Introduction to Azure Data Factory
This article applies to version 1 of Azure Data Factory, which is generally available (GA). If you are using version 2 of the Data Factory service, which is in preview, see Introduction to Data Factory V2.
What is Azure Data Factory?
In the world of big data, how is existing data leveraged in business? Is it possible to enrich data that's generated in the cloud by using reference data from on-premises data sources or other disparate data sources?
For example, a gaming company collects logs that are produced by games in the cloud. It wants to analyze these logs to gain insights into customer preferences, demographics, usage behavior, and so on. The company also wants to identify up-sell and cross-sell opportunities, develop compelling new features to drive business growth, and provide a better experience to customers.
To analyze these logs, the company needs to use the reference data such as customer information, game information, and marketing campaign information that is in an on-premises data store. Therefore, the company wants to ingest log data from the cloud data store and reference data from the on-premises data store.
Next they want to process the data by using Hadoop in the cloud (Azure HDInsight). They want to publish the result data into a cloud data warehouse such as Azure SQL Data Warehouse or an on-premises data store such as SQL Server. The company wants this workflow to run once a week.
The company needs a platform where they can create a workflow that can ingest data from both on-premises and cloud data stores. The company also needs to be able to transform or process data by using existing compute services such as Hadoop, and publish the results to an on-premises or cloud data store for BI applications to consume.
Azure Data Factory is the platform for these kinds of scenarios. It is a cloud-based data integration service that allows you to create data-driven workflows in the cloud that orchestrate and automate data movement and data transformation. Using Azure Data Factory, you can do the following tasks:
Create and schedule data-driven workflows (called pipelines) that can ingest data from disparate data stores.

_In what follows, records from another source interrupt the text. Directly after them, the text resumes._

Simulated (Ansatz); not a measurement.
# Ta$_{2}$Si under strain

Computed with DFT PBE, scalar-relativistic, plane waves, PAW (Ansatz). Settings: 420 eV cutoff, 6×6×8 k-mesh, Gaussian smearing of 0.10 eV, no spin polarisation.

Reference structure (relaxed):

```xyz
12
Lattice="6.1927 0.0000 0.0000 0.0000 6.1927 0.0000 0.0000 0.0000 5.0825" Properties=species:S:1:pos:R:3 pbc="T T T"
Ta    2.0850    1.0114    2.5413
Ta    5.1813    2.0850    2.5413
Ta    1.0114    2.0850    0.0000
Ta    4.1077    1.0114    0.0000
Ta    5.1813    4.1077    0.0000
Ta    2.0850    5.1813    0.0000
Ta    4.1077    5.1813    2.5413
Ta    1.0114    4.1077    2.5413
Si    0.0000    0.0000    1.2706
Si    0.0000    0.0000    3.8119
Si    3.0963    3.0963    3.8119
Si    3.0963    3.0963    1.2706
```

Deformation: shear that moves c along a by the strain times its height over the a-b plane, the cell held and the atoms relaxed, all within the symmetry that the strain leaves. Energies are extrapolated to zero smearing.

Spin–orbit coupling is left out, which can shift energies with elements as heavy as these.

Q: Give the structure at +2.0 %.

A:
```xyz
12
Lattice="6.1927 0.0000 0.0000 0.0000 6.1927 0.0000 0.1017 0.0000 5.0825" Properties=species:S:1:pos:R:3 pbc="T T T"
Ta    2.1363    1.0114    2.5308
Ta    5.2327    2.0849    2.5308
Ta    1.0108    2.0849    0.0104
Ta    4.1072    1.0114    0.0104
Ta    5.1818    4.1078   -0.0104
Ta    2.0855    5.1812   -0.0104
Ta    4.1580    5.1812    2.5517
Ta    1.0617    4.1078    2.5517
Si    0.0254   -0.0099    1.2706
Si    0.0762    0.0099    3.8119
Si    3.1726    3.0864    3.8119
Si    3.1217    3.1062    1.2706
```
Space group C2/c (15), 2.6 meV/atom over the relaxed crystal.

Process or transform the data by using compute services such as Azure HDInsight Hadoop, Spark, Azure Data Lake Analytics, and Azure Machine Learning.
Publish output data to data stores such as Azure SQL Data Warehouse for business intelligence (BI) applications to consume.
It's more of an Extract-and-Load (EL) and Transform-and-Load (TL) platform rather than a traditional Extract-Transform-and-Load (ETL) platform. The transformations process data by using compute services rather than by adding derived columns, counting the number of rows, sorting data, and so on.
Currently, in Azure Data Factory, the data that workflows consume and produce is time-sliced data (hourly, daily, weekly, and so on). For example, a pipeline might read input data, process data, and produce output data once a day. You can also run a workflow just one time.
How does it work?
The pipelines (data-driven workflows) in Azure Data Factory typically perform the following three steps:
Connect and collect
Enterprises have data of various types that are located in disparate sources. The first step in building an information production system is to connect to all the required sources of data and processing. These sources include SaaS services, file shares, FTP, and web services. Then move the data as-needed to a centralized location for subsequent processing.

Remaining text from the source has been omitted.